Many Western cinemaphiles were first introduced to Iranian movies in 1997 after director and screenwriter Abbas Kiarostami took home the well-deserved Palme d’Or for his film Taste of Cherry. And yet Iranian film has had a long and lively history — one that began well before Taste of Cherry and has often been fraught with political and social controversy. As the world holds its collective breath awaiting the results of the Iranian election and all its implications, here is a list of 10 films that have stirred the country’s politics over the years.
1. The Cow (Gaav), Dariush Mehrjui, 1969
One of the first, if not the first, of Iran’s New Wave films, this picture had an enormous influence on Iranian cinema, pushing several generations of filmmakers to focus on serious social issues. Perhaps not the most entertaining movie, The Cow, a psychological drama, portrays a poor villager who is so upset by the loss of his cow that he begins to think he is the cow, eating hay and living in the barn. The shah banned The Cow for depicting the country as poor and backward, but it is rumored that Ayatollah Ruhollah Khomeini respected the film so much that it was the reason he did not ban movies outright in 1979.

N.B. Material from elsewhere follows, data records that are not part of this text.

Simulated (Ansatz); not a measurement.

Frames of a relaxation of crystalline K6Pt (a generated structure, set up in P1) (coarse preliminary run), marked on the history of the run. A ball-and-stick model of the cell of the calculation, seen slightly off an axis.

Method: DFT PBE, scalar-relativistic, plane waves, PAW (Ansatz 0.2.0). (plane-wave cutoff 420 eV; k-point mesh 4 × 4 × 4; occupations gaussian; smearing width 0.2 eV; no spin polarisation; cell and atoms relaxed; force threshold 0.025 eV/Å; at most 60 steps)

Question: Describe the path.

2. Caesar (Qaysar), Masoud Kimiai, 1969
Caesar is one of the first to develop what is perhaps my favorite Iranian film archetype, the Iranian antihero. Starring Iran’s version of Clint Eastwood, Behrooz Vosooghi, Caesar tells the story of a man who, after coming home to find that his sister has been raped, avenges her honor by going to kill the guilty parties. This film signaled a turn to increased depictions of violence in Iranian cinema in the 1970s and appealed to a whole generation of young Iranians who liked the idea of vigilante justice. It was these same kids who overthrew the shah, many sporting the Caesar hairdo.
3. The Deer (Gavaznha), Masoud Kimiai, 1975
The Deer also stars Vosooghi, a poor man who takes on the authorities. This time, the protagonist is an opium addict running from the police. The original film ends with a spectacular shootout, but the censored version shown in Iran in 1975 ends on themes of surrender. In fact, The Deer was the film playing at Cinema Rex in 1978 when its doors were locked and set on fire, killing the 500 patrons trapped inside — an event that marked a major turning point in the revolt against the shah.
4. The Imperiled (Barzakhiha), Iraj Ghaderi, 1982 One of the earlier Iran-Iraq War films, The Imperiled follows a small group of anti-revolutionaries accidentally freed by the opening of the shah’s prisons in 1980. During their escape to the Iraqi border, this group — a former SAVAK agent, a capitalist, and a murderer — get caught up in the war, valiantly defending an Iranian border town. Iranian film connoisseurs might consider The Imperiled an odd, if not obscure, top-10 pick. But though The Imperiled was never banned, authorities disliked the movie so much that it essentially ended the careers of its stars — Malik Motii, Ali Fardin, and Said Rad (all icons from the ’60s and ’70s). The controversy surrounding the film eventually led to the resignation of the minister of culture and Islamic guidance, who was succeeded by Mohammad Khatami, who later became president. Mohsen Makhmalbaf, a godfather of sorts in contemporary Iranian cinema, hated The Imperiled so much he claims it was the reason he started making movies.
5. Bashu, The Little Stranger (Bashu, Gharibeh-ye Kuchek), Bahram Beizai, 1986
This is by far one of the best Iran-Iraq War films, distinguished by director Beizai’s treatment of taboo subjects. A cry against a war that eventually killed more than a million Iranians, it was banned by the authorities. The film was also controversial for taking on ethnic disparities and racism in Iranian society by depicting a dark-skinned child from southern Iran trying to fit in among the white northerners. Equally daring at the time, it highlights a strong female character, typical of Beizai’s films but rare for 1980s Iranian cinema. The drama centers on a child named Bashu who, after his family and village are destroyed by the Iraqi Army, escapes to a farm run by a woman and her two children. The woman (who becomes Bashu’s adoptive mother) is left to fend for herself and her children in a difficult environment.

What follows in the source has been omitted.